Search code examples
c#file-formatmnist

Reading MNIST Database


I am currently exploring neural networks and machine learning and I implemented a basic neural network in c#. Now I wanted to test my back propagation training algorithm with the MNIST database. Although I am having serious trouble reading the files correctly.

Spoiler the code is currently very badly optimised for performance. My aim currently is to grasp the subject and get a structured view how things work before I start throwing out my data structures for faster ones.

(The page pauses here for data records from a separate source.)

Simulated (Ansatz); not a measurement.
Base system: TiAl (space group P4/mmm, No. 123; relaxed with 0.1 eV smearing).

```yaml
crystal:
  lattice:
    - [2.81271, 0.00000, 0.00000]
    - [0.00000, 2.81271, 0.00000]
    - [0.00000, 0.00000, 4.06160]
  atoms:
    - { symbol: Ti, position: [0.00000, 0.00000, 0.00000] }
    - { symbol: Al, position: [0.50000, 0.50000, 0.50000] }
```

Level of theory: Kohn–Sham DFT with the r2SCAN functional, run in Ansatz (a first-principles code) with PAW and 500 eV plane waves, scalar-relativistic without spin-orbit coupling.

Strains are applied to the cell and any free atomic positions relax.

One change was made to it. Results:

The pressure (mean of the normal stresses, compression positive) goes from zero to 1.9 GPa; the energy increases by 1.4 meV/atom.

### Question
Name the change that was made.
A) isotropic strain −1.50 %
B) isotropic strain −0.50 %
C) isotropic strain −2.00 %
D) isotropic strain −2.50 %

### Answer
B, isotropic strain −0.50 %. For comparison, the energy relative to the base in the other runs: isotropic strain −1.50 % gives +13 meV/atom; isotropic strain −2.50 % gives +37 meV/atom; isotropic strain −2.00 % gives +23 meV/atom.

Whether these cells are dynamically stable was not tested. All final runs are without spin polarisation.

To train the network I want to feed it a custom TrainingSet data structure:

[Serializable]
public class TrainingSet
{
    public Dictionary<List<double>, List<double>> data = new Dictionary<List<double>, List<double>>();
}

Keys will be my input data (784 pixels per entry(image) which will represent the greyscale values in range from 0 to 1). Values will be my output data (10 entries representing the digits from 0-9 with all entries on 0 except the exspected one at 1)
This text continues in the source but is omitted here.